Nouriel Roubini argues that housing bulls who believe "sub-prime is only 6% of the mortgage market" are hallucinating. The real figure, he suggests, is closer to 50%.
Roubini's logic?
- Sub-prime are now 13% of the stock of mortgages, not 6%.
- Sub-prime mortgages were at least 20% of mortgage originations in 2005 and 2006.
- The same “monster” lending practices used for subprime mortgages were also used for most “near-prime” and “prime” mortgages.
- Many pseudo “near-prime” mortgages (such as Alt-A) are undistinguishable from sub-prime ones and have now sharply rising default rates
- What is defined as sub-prime is subject to highly cosmetic accounting by banks: the rule that FICO scores of 660 or below are sub-prime is often diluted down to 630 or even 620 to exclude many mortgages from a sub-prime classification.
- Counting all of the categories above, subprime-like mortgages accounted for almost 50% of all originations in 2005 and 2006 not the 6% figure spinned by the industry lobbies.

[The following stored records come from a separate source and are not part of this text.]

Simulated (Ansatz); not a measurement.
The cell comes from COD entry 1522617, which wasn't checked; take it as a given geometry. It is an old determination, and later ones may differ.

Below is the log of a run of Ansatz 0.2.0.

Will sub-prime spill over into "near prime" and prime"? Others will no doubt argue "no," but the logic is familiar. I will never forget the morning meetings in the fall of 2000 when technology analyst after technology analyst argued fervently (and convincingly) that the consumer-Internet meltdown that had clobbered the wacky dotcoms would never spill over into telecom equipment, semiconductors, software, etc. It took six months, but boy did those dominoes fall...
I agree with you. Sub-prime mortgages is closer to 50% of the Mortgage market and rising. And it is unlikely that Sub-prime will spill over near-prime and prime mortgages. No question about it.